View Single Post
  #18   Report Post  
Posted to alt.home.repair
SteveB SteveB is offline
external usenet poster
 
Posts: 806
Default Why hasn't my copper pipe burst after feezing?


"Edwin Pawlowski" wrote in message
...

"jack" wrote in message
Sealing the top doesn't seem right. The one time I had broken pipes,
they were drained, but there was some residue left in low spots. They
had plenty of room to expand into.

I thought a better test would be to put a right angle bend on the pipe;
then fill it and let it freeze. The right angle would reduce the ice's
ability to expand, and would be pretty much like real plumbing.
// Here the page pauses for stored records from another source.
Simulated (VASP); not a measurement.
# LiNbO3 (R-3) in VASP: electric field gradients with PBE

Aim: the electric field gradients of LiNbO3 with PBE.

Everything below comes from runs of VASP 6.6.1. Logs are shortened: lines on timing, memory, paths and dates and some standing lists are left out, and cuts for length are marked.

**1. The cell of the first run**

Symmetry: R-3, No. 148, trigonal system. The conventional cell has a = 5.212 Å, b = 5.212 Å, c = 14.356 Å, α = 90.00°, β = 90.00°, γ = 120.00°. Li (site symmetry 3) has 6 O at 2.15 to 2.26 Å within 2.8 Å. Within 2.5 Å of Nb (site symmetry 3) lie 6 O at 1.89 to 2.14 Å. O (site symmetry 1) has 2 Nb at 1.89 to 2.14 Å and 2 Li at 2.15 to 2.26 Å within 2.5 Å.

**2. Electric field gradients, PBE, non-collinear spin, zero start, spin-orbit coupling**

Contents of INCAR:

4 hours at zero and it didn't do anything but freeze. It didn't even
swell.

Apparently my simulation is deficient. Maybe the bottom of the L has to
be much longer?


If you don't seal the water in some manner it will move to the outside and
not exert pressure on the tubing walls. The water in low spots of your
pipe is a different scenario of a test pipe in the freezer. At some point
the water at the ends freezes and makes a plug. Later the center freezes
and exerts pressure in all direction but since the shallow water at the
ends froze first, it can burst the tubing.

You may find this interesting too. Hot water pipes can freeze before cold
water pipes.
http://www.gi.alaska.edu/ScienceForum/ASF4/440.html


As an aside (something probably totally irrelevant and not to do with this
discussion), I have seen and fixed LOTS of spindles in ornamental metal
railings and fences that were burst from freezing. When constructed, the
ends were not welded totally shut, and water infiltrated from somewhere. It
is amazing to look at these burst tubes, as they are burst in all places.
At the top, the bottom, in the middle, everywhere. One would think that the
water would migrate to the low point, and freeze there. Yet there are
obvious bursts in the middle of six foot sections. Maybe that's just the
point at which it started freezing after filling the tube half full. And
this was in the temperate climate of Las Vegas, and it's not that cold
there.

Point is, freeze bursting may be totally predictable and scientific and
explainable, but from my observations, it burst in some pretty weird places.